What are you afraid of?
Like really afraid of…?
Far too often I’m afraid of what people think. It paralyzes me…leaves me unable to move. So…I retreat…leaving life to pile up while I ignore it…ready to greet me in all its vigor when I’m forced to face it.
I’d been avoiding several situations over the past few months…hoping they’d go away…and I finally realized last week that they aren’t going anywhere and I’d have to deal with it.
I was really scared…
…mostly because I was afraid that I’d look bad…
…or that I wouldn’t be good enough.
God reminded me this morning that it doesn’t really matter what other people think. As long as I’m going about life in the way that I believe He’s directing me…I’m okay.
He’s got my back.
Done!
I was listening to the radio this morning and Natalie Grant’s “Your Great Name” came on…
“Every fear; has no place; at the sound of Your Great Name
The enemy; he has to leave; at the sound of Your Great Name”

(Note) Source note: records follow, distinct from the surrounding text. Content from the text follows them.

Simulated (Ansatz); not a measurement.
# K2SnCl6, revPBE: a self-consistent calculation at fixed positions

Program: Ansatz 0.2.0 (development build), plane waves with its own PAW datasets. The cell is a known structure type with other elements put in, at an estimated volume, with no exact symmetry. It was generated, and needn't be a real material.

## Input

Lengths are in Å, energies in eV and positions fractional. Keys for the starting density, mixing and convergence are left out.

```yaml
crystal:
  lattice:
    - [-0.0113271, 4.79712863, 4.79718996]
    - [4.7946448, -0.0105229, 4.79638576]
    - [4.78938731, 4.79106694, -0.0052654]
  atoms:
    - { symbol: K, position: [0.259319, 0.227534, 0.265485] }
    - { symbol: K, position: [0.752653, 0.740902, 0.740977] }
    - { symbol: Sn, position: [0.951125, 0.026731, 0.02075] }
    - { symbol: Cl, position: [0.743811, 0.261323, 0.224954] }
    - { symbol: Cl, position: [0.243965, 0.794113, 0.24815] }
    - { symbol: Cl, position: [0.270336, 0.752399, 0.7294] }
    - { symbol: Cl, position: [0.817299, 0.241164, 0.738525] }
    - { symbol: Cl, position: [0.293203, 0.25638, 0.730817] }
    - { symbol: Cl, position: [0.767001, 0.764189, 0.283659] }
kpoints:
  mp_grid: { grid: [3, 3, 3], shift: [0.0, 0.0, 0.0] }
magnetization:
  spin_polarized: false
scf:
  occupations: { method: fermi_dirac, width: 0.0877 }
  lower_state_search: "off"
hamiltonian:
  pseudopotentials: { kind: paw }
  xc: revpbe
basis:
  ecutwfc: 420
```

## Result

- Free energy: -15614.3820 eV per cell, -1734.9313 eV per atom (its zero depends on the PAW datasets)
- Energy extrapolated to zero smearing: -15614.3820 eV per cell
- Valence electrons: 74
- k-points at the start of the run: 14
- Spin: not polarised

Hearing this reminded me of how rediculous it is for me to fear the things I do. My fear has no place when Jesus in involved! The only thing I need to fear is dishonoring Him and if I’m not doing that…He’s more than capable of handling it!
I’m getting better at recognizing that the fear of have is not from Him. Its from Satan who is trying to destroy…and even he has to flee at the sound of Jesus’s name.
Good Stuff.
Oh, the energy we would safe if we would just remember the power that His Great Name holds…and the truth in His word…
He’s got this handled…
And He is GOOD!
PS. No Starbucks this morning…I saved my $3.16!